East Timor or Timor-Leste, officially the Democratic Republic of Timor-Leste (Portuguese: República Democrática de Timor-Leste, Tetum: Repúblika Demokrátika Timór-Leste), is an island country in Southeast Asia. It comprises the eastern half of the island of Timor, the nearby islands of Atauro and Jaco, and Oecusse, an exclave on the northwestern side of the island surrounded by Indonesian West Timor. Australia is the country’s southern neighbour, separated by the Timor Sea. The country’s size is about 15,007 square kilometres (5,794 sq mi).
East Timor was colonised by Portugal in the 16th century and was known as Portuguese Timor until 28 November 1975, when the Revolutionary Front for an Independent East Timor (Fretilin) declared the territory’s independence. Nine days later, it was invaded and occupied by the Indonesian military; it was declared Indonesia’s 27th province the following year. The Indonesian occupation of East Timor was characterised by a highly violent, decades-long conflict between separatist groups (especially Fretilin) and the Indonesian military.

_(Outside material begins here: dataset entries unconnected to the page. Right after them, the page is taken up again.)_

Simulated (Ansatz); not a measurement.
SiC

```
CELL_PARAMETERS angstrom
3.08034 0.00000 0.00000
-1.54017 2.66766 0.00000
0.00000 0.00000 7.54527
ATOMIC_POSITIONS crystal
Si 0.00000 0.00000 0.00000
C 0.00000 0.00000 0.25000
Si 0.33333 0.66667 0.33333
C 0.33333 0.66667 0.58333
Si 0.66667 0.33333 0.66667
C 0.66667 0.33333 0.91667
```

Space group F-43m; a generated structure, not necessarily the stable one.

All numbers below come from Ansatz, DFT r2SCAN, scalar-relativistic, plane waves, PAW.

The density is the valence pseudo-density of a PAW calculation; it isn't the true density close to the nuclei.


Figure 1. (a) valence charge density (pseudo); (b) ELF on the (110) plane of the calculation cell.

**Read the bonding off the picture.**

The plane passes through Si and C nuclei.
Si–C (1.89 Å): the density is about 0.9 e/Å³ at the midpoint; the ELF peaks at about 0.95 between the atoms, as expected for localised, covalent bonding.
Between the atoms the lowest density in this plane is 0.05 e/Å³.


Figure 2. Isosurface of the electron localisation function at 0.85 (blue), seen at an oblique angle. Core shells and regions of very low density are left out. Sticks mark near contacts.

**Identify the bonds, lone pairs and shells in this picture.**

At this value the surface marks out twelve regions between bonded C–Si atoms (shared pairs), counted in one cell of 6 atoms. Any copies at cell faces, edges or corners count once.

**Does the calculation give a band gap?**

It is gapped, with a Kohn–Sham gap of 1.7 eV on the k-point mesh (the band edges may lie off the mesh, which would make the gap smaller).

In 1999, following the United Nations-sponsored act of self-determination, Indonesia relinquished control of the territory. As Timor-Leste, it became the first new sovereign state of the 21st century on 20 May 2002 and joined the United Nations and the Community of Portuguese Language Countries. In 2011, East Timor announced its intention to become the eleventh member of the Association of Southeast Asian Nations (ASEAN). It is one of only two predominantly Christian nations in Southeast Asia, the other being the Philippines, as well as the only country of Asia to be located completely in the Southern Hemisphere.